Loss and damage fund loses its biggest backer
Leading climate expert Saleemul Huq passes away, leaves behind a legacy of climate justice
Saleemul Huq, a leading voice on international climate discourses, climate crisis adaptation and climate justice from the Global South, passed away at his home in Dhaka, Bangladesh on October 28. An expert on the links between the climate crisis adaptation, environment and development, loss and damages, Huq was among the authors of the third, fourth, and fifth assessment reports of the UN’s Intergovernmental Panel on Climate Change (IPCC). In 2022, Nature magazine listed him among the top 10 global scientists. He was director of the International Center for Climate Change and Development (ICCCAD) in Dhaka and a professor at the Independent University, Bangladesh. He co-founded the Bangladesh Centre for Advanced Studies (BCAS), an independent think tank focused on environmental policy after finishing his PhD from Imperial College London, UK. He was a senior fellow at the International Institute for Environment and Development (IIED) based in the UK and a senior adviser on locally led adaptation with the Global Center on Adaptation (GCA). He was part of multiple teams that advised the UN and United Nations Framework Convention on Climate Change (UNFCCC) since the formation of the UNFCCC.

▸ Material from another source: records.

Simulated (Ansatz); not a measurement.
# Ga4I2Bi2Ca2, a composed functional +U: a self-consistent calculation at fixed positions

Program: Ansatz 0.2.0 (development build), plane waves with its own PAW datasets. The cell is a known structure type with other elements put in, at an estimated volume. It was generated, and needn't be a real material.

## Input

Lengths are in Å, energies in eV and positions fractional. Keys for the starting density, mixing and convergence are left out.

At a time when climate negotiations were dominated by leaders and bureaucrats from the developed world, this British-Bangladeshi professor educated the global climate community about the crisis faced by the most climate-vulnerable countries. He advocated for locally led adaptation from the experience of Bangladesh. A framework that emphasises the role of local communities, community-based organisations, small businesses, community members, citizen groups, local governments, and private sector entities at the lowest administrative levels in decision-making around climate adaptation interventions. Locally led adaptation helped rural communities to find their research-based solutions to problems, such as improving flood embankments and adjusting different cropping patterns in response to the climate crisis. This was when adaptation was pushed as a top-down idea through the UNFCCC processes to most climate-vulnerable countries in the Global South. Huq took farmers from Bangladesh to UNFCCC negotiations and got them to talk about their experiences of living with the climate crisis and adapting to the changes. He brought together the Least Developed Countries (LDC) including Bangladesh, Afghanistan, Bhutan and Nepal from South Asia, and advised them to create a global movement that helped these countries to navigate challenging global negotiations and secure support from the international community.
Huq pioneered the concept of loss and damage, the phrase increasingly now used to refer to the environmental and social deterioration that can be scientifically attributed to the increase in global temperatures of at least one degree Celsius due to greenhouse gas emissions since the Industrial Revolution. He advocated for a loss and damage programme and a fund for the countries in the Global South that are disproportionately hit by loss and damages by the climate crisis. At COP 27 in Sharm El-Sheikh, Egypt, countries reached a historic decision to establish and operationalise a loss and damage fund. This was possible because of the longstanding advocacy by Huq and his colleagues.
For Indian researchers, Huq’s work on locally led adaptation and loss and damages offers many insights. In particular, his ideas could help to bridge the gap between national and state climate policies and various ways in which frontline communities across the country are adapting to climate change or shifting from vulnerable locations.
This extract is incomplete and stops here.